I consider $C(X,\mathbb{R})$ the space of continuous functions from a compact metric space $X$ to $\mathbb{R}$ with the supremum norm. I would like to prove Dino’s theorem
Let $(f_n)_n\subset C(X,\mathbb{R})$ be an increasing sequence of functions that converges pointwise to $f$ with $f$ continuous. Then $f_n$ converges uniformly to $f$.
Here is my attempt that should be false because I do not use the fact the sequence is increasing :
Let $\varepsilon>0$ and define $A_{n,\varepsilon}=\{x\in X : \lvert f(x) -f_n(x)\rvert<\varepsilon\}$. We have that $A_{n,\varepsilon}$ is open as the pre image of $[0,\varepsilon)$ (open in $\mathbb{R}_{\geq 0}$) by $g=\lvert f-f_n\rvert$ and $g$ is continuous. Let $x\in X$, we have by pointwise convergence the existence of an integer $N(x)$ such that $\lvert f(x)-f_{N(x)}(x)\rvert < \varepsilon$ such that $x\in A_{N(x),\varepsilon}$ so $X=\cup_{n\in\mathbb{N}}A_{n,\varepsilon}$. Since $X$ is compact, there exists a finite open cover $A_{i_1,\varepsilon},…, A_{i_k,\varepsilon}$. Let $N=\max(i_1,…,i_k)$, then for all $n\geq N$ we have that $\sup_{x\in X}\lvert f_n(x)-f(x)\rvert<\varepsilon$.

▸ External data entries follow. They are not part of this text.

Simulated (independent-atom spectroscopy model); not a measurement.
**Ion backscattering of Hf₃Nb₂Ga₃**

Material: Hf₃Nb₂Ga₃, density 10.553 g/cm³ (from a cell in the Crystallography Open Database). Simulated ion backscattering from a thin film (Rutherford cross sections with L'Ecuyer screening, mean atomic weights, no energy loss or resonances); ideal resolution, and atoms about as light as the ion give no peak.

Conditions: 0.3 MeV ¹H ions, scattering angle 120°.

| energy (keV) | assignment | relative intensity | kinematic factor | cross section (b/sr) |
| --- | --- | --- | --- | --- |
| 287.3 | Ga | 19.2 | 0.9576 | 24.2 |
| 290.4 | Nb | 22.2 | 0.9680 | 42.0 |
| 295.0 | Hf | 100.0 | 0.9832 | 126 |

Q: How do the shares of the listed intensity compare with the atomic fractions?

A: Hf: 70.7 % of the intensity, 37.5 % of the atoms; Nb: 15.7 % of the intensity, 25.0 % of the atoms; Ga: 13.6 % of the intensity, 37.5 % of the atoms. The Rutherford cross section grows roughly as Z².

Do you see where is the mistake please ?
EditMistake found I think : in the definition of $A_{n,\varepsilon}$, the $n$ does not depend on $\varepsilon$ and is by no mean related to the very definition of pointwise convergence of $f_n(x)$ to $f(x)$. Hence, it is possible that by taking a rank $N$ we have $\lvert f_N(x)-f(x)\rvert<\varepsilon$, and then at rank $N+1$ we have that $\lvert f_{N+1}(x)-f(x)\rvert>\varepsilon$.